Ferenc Nemeth – Triumph

Triumph has many meanings from the small things in our life to the most meaningful achievements. As we live our lives, we constantly affirm our aspirations as well as we overcoming obstacles. Triumph is a celebration of all that and more. The title of the CD represents Ferenc’s hopes for a future where individuals can reach their highest potentials and the collective mass of humanity work together as a unified hope.

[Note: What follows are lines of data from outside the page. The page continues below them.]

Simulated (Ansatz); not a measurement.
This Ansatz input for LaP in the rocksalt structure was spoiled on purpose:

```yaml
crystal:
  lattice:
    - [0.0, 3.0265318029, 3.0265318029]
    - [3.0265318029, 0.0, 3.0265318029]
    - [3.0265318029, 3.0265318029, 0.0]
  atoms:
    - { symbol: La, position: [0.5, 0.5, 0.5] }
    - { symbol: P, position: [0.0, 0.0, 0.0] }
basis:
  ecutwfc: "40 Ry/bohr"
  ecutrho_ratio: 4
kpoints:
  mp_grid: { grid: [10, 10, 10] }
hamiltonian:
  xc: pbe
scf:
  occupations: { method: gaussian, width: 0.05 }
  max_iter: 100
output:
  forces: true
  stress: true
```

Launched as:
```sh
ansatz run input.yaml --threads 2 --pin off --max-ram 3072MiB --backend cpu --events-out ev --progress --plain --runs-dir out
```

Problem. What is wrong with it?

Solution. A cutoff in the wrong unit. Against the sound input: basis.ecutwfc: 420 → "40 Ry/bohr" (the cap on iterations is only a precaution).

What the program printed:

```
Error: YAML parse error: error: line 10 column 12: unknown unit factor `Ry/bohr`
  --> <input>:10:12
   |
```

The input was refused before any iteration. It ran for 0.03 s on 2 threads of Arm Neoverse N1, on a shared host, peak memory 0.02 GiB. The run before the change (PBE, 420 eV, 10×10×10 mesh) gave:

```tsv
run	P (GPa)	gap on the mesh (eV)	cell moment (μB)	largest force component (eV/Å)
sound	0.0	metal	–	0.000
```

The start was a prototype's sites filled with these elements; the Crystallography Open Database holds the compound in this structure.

Ferenc explains; “Triumph also represents my personal experiences, the many things that I’ve been through in my life. Coming from a small village (1000 people), moving out of my parents’ house at age 14, trying to practice and learn everything while everyone around me is trying to convince that by playing music I will not make a living, moving to a big city, learning to adjust to different communities, being bullied, fighting for my rights as an artist on my own and in a different country, getting recognized and being accepted as a foreigner, losing friends and family, going through hardships. All this and of course many beautiful things like meeting new people, new friends, mentors, traveling, see the world opening in front of you, loving and being loved, experiencing the many wonders that life gives us and celebrating life itself.”

Thematically the songs on Triumph are based around the many feelings and experiences that we as humans go through: Triumph, Purpose, Joy, Longing, Hope, Sorrow and Wishful Thinking. These songs were written over a long period of time and were not just put together for this project. So their true reflection has a timeless feeling.  Ferenc only wrote a song when he had a specific point of inspiration.  It is a true expression of a moment, captured in its truest form.  Ferenc is not able to just write for a commission. Instead, his compositional ideas and themes always come from an emotional center of his being and each song was written with the feeling that the title represents. Ferenc expands; “I am conscious and concerned about how we are progressing as human beings. Are we evolving? Are we getting better? These are some of the questions that I am trying to find answers for and hoping that with my music I can contribute to that fabric for a better future. “

The album was written more like a Symphony. The ending of one song is connective to the beginning of another; with well-placed interludes they blend into each other, forming a collective message as a whole.  “Triumph” the title track, is a textural journey of rhythmic complexities, call and answer conversations that exemplifies the ensemble’s ability to play off of each other.  “Purpose” gives a feeling of direction as the track uplifts the listener, propelled by Nemeth’s buoyant pulses, toggling between bop, free-bop and mainstream whereas “Joy” is a jubilant emotive piece that guitarist Lionel Loueke embellishes by vocally doubling his single note lines.  The quartet tears down walls, shifts strategies, and morphs anthem-like movements with soaring lines, and upbeat incursions.  On “Longing” Werner and Nemeth interact with sympathetic passages, then are joined by Redman and Loueke that all together create a broad temporal plane.  On the solo section, Werner displays clusters of introspective moments, while again Loueke and Redman, backed by Nemeth’s superb ability to listen and complement each moment, drives this heart wrenching composition to its fullest potential.

Continuing on the journey with “Hope,” based on a two motif theme, Werner begins by stating the first motif, melodic and simple in nature, which is followed by Loueke stating the second motif, which creates a rhythmically active counterpoint.  What is most interesting about this piece is how Nemeth creates full lower end sound with his bass drum and lower pitched floor toms.  Because this ensemble does not contain a bass player, the listener is able to hear the fine lower end work of drummer Nemeth.  “Sorrow” and “Wishful Thinking” is a somber, introspective piece treated with African rhythms and microtonal interludes, with either mystical qualities or executed via disparate tonal swashes. Guest vocalist Barbara Togander and Lionel Loueke add an instrumental vocal impression to the piece that tethers the two in a uniting sound. Redman and Werner create propelling undercurrent, working almost as one united mind.  Throughout the recording we hear the work of arranger/conductor Nicolas Sorin, and his excellent woodwind orchestrated and conducted contributions, but this particular piece is especially poignant.  Overall, this embodiment of compositions is a full-fledged global musical perspective, a conglomerate of beguiling propositions, meant to evoke the human spirit.

In addition, in 2011, Ferenc has launched an app at the Mac AppStore called “Drum School,” that is an educational tool, including over 300 drum grooves and hand exercises. This app is a rhythm library, an instructional DVD and a method book, all in one. (www.drumschoolapp.com)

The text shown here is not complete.